So, another Sunday has arrived. And we shall praise and bless and worship the Lord of Hosts this Sunday, for it is right and fitting so to do. it has occurred to me that bion demotikon ouk ekhw. I am planning to buy a small flat in Johannesburg. I shall have to consider carefully where to buy; I was thinking Florida. Not Melville, but close to it. I was thinking of Auckland Park, but I was told that they are planning a large development there and I should be well advised not to go there. There's always the Parks. Parktown, etc. But I want only a small cheap flat, which I can let out. I should have to think carefully then, where to go, because if I want anything like a decent rental, it'll have to be somewhere half decent itself. But I don't want to end up paying through the nose for levy and rates, you see, because I have to pay those here as well. I have a certain budget. The possibility exists still, that I might buy in the country. That might be a lot easier in the short term, but it might be difficult to get tenants if it was in a really out of the way place, like Vanrhynsdorp. Calvinia might be more sensibletune. It's a bigger place, and people are more likely to want to stay there. In fact Calvinia is an attractive proposition. But not as attractive, I'll aver, as Jo'burg. Because people are very friendly in Jo'burg. I've got to remember that argyrion eiserkhomenon ou dekhomai eis ten trapezan. That's Greek, you see. At least I think it's right, I didn't look up the word I ought to have done. Khreia might have been an alternative word.

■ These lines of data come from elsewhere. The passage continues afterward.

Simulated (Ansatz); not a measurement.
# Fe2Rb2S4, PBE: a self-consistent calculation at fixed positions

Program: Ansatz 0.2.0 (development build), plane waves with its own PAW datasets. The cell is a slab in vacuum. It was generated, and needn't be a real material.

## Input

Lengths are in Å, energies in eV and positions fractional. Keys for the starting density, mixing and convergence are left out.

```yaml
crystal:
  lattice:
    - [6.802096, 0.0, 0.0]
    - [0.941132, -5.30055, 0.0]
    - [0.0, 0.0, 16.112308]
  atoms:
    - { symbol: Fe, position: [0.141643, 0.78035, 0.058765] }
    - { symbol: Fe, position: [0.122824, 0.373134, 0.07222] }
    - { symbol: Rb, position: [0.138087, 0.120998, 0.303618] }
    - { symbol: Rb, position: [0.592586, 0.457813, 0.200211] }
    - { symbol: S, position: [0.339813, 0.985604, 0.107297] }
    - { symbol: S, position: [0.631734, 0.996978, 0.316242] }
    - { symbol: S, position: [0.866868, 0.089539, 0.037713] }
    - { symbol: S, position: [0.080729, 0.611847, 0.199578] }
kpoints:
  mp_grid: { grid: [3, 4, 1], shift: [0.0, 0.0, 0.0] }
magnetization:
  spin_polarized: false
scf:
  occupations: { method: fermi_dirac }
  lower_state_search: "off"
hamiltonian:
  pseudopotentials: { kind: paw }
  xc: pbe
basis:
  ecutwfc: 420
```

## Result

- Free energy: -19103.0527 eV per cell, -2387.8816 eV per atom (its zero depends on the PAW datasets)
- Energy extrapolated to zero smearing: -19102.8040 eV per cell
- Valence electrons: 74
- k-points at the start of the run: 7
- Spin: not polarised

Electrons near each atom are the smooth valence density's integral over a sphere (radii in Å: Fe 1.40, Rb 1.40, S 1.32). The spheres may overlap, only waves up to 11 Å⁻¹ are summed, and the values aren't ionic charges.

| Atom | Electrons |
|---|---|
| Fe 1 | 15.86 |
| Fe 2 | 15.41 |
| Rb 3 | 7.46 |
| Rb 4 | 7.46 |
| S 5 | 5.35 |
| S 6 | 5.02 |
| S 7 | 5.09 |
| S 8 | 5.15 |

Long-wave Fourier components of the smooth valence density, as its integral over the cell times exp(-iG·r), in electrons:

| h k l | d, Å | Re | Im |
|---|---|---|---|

Maybe I should look for a one bedroom flat with a lounge big enough for me to sleep in it. That might be more sensible. Then if I had anyone coming to stay they would go in the bedroom and I would doss down on the sofa. The question is, where do I want my second home to be? Johannesburg, for the people, or Calvinia, for the bush? One has to think of letting it. Where would be easier to find tenants. Jo'burg, obviously. And one would have to let it unfurnished, because that's how you do it. Which basically means I'd have to have a pile of furniture in storage locally so that when I moved there I could have -- but no, that doesn't work. Either I let it OR I live in it. Not both. I could let it for a couple of years, and then have it there for a couple of years, to go and stay in, and then let it again. But if it's not creating income then I have to pay the levy and the rates.

Oh dear suddenly it's become complicated. That means I'm not in the flow of the Word concerning it. OK, drop it, come back to it.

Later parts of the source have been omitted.